Tuesday 15 January 2013

TOWARDS RENAISSANCE?



This Bergman's essay-like film represents the dark Middle Ages and people who struggle the ignorance, the void, the plague of that time. The movie is based on a contrast between death and life. The contrast between fear and happiness, between flagellants and artists. Between people who blindly believe and people who want to know. 

The existential questions asked in this movie are presented directly and the symbolism is quite obvious. The main character, the knight Antonius Block, is asking questions and stating his thoughts directly through monologues or dialogues with Death while his chess game with Death itself depicts a human struggle to live and to achieve the meaning of life.

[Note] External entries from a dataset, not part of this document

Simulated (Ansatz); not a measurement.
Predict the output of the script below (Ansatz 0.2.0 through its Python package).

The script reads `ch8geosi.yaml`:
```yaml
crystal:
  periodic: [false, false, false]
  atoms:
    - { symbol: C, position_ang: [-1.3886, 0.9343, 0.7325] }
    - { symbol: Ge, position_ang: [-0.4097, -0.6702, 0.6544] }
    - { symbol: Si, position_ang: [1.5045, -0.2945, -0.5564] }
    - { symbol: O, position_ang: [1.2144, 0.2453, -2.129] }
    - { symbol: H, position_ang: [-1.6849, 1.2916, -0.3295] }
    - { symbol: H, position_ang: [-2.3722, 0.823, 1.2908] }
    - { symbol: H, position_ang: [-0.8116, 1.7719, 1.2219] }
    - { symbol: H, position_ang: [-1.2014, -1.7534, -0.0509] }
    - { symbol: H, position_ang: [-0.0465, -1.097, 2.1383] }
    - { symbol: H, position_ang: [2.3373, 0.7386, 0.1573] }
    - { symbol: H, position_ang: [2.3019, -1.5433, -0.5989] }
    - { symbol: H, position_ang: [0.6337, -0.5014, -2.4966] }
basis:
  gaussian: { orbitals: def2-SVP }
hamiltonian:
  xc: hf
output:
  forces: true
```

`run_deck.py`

The philosophy of the movie is introduced in Block's confession. He wants to know, he cannot believe. He believes that people created god out of fear, but he wants to experience him with his senses. 

“To believe is to suffer. It is like loving someone in the dark who never answers.”



Although the title of the movie refers to the last chapter of the Bible, the Book of Revelation or the Apocalypse, I believe that the end of the movie does not indicate death. It displays what is still left to live. And although Antonius Block dies, he helped the happy family to stay alive which leaves us with optimistic thoughts of leaving the Middle Ages and entering the Renaissance, the time of the human, of art, of knowledge, of life.


“I want knowledge. Not belief. Not surmise. But knowledge.”